I’ve been a little quiet on the art front here of late. But that does not mean I have not been busy. On the contrary, the past month has been one of the most productive art months I have had in a while and has finally given me an answer to a question that has plagued me for years.
What does it mean to be a ‘good’ artist?
As a kid, I loved drawing and painting, and took art as a subject at school all the way up to my university entrance exams. But I never considered myself to be a ‘good’ artist, not when I looked at my grades. If it wasn’t for the fact that Art History was 50% of the grade, I probably would have failed. But I would have stuck with it anyway, because I loved making art.
Also, my favourite art teacher once said to me, “Jodie, you are actually a very good artist, but I can’t give you high marks because you never follow the brief! You always have to do it in your own style, and there are no grading rubrics for originality” (I’m paraphrasing here… it was 20 something years ago).
Since leaving school and going into various careers, I have kept up my art practice, albeit sporadically. I have had many ‘art phases’ where I buy a bunch of supplies and some canvases and throw myself into painting things for a few months, only to let it fizzle out, supplies gathering dust in a box in the corner.

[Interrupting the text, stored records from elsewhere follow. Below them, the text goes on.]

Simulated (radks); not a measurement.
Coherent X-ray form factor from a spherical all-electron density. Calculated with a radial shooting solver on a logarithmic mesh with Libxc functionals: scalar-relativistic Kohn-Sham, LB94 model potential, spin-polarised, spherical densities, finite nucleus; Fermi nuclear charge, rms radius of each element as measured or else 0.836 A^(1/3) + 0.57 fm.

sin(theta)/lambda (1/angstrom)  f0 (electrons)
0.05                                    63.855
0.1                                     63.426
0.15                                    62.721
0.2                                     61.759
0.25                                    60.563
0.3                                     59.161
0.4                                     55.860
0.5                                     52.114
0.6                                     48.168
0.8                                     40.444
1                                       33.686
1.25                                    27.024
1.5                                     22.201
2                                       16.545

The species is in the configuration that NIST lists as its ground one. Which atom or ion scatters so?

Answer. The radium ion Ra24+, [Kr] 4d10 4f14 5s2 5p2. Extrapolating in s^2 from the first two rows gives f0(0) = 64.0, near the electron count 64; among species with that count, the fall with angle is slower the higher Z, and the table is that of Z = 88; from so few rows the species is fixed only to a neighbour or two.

But last year, when going through one of those inevitable take-stock-of-things moments, it occurred to me that what was lacking in my life was a routine creative practice. I was struggling with different writing projects for work and for myself, and generally feeling blocked in all things. So, I got a few watercolours and a small watercolour sketchbook and started following the Doodlewash prompts. I did this for a month and as a result, art became something of a routine where I would sit down and paint something at least three days a week.
The Internet and Instagram are excellent for this. There are new challenges and lists of prompts every month, and I tried them all for a whole year. But still, something wasn’t quite working. I was getting better and better at the technical side of things, but I still didn’t really feel like I was making the art I needed to make. It felt like the prompts were actually restricting me rather than helping me and I was finding it less and less motivating to follow them.
Enter Get Messy and art journalling!
I’d heard of art journalling but didn’t really understand the concept behind it. I had already become a huge fan of my bullet journal and thought it must be like that, but a bit more arty, and since I was already doodling and putting stickers in my bullet journal, at some level I thought I already was art journalling. Oh how wrong I was!
Towards the end of March, I came across a tweet that announced the start of the Sketchbook Revival 2020, a free 12-day online art course that would inspire people to get back into their sketchbooks. Never one to turn down a free course, I bookmarked the tweet and went to the website. I was a week early, but there was a pre-course assignment: make your own sketchbook for the Sketchbook Revival. The class was given by Caylee Grey, founder of Get Messy, and in it she showed me how to take an old book binding and fill it with a large quantity of art and junk papers to create a unique sketchbook all of my own. I was hooked, I had to know more.
The following week, there was an open online hangout where non-members could meet current members and follow a class before getting down to doing some art. All together. All online. And it was wonderful! All in all, there were about 80 participants, which sounds mad, but it was skilfully managed and we were separated off into smaller groups so we could get to know each other and complete the three assignments.
But what really sold me on this way of doing art was seeing what other members produce. Art journalling is an all-encompassing art form that really encourages exploration and introspection, and this was what I had been missing in my own practice. It’s about leaving all preconceptions at the studio door and just having fun. It’s about play, and feelings and actual getting-your-hands-dirty feeling as well. The tactile sensations of running my fingers through paint, and then throwing in some chalk pastel, or sticking an image down on top of it. All of this allows for a freedom of expression that I had not felt before.
So, what is the answer to the question “What makes a ‘good’ artist?”
Simple. There’s no such thing as ‘good’ and ‘bad’ artists.
Sure, you can be a technically proficient painter or illustrator, and that is awesome, but we don’t all have to be that. I have seen so many beautiful works of art painted by artists who never went to school, never had the training, never learnt the techniques. But what they did have and do have is a need to play with materials to create something they want to look at.
And anyone can do this.
You can do this.
If you want to create something, create it.